Google dropped the support of its Google Chrome browser on 32-bit Linux operating systems. This is very unfortunate, but not deadly. This change doesn’t affect the Chromium browser – the Open Source project behind Google Chrome.
The two are very compatible. In fact, if you use the Google Sync in Google Chrome to synchronize your passwords, bookmarks, settings, etc. to Google, then Chromium will just pick them all up from there, once you login. All your extensions will get installed and will continue working as well.
Here’s a link for those Fedora users who want to perform a manual installation. Using dnf is probably easier:
dnf copr enable spot/chromium dnf install chromium
Hopefully, 32-bit Linux Chromium will survive much longer…

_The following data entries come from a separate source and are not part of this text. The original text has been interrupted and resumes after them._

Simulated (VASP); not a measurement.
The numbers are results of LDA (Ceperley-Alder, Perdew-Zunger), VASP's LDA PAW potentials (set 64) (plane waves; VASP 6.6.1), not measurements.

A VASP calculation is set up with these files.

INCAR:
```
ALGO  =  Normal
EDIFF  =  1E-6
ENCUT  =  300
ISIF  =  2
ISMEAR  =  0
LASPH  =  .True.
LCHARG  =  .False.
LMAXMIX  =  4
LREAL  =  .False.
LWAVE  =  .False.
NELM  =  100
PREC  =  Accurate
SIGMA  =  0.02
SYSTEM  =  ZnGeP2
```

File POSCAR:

Update: Here is how to bring back Flash plugin, for those who need it:
wget http://mirror.yandex.ru/fedora/russianfedora/russianfedora/nonfree/fedora/updates/23/i386/chromium-pepper-flash-20.0.0.306-1.fc23.R.i686.rpm file-roller --extract-here ./chromium-pepper-flash-20.0.0.306-1.fc23.R.i686.rpm mv usr/lib/chromium/PepperFlash /usr/lib/chromium-browser/
Restart chrome after that and verify that you have the Adobe Flash Plugin on the about:plugins page.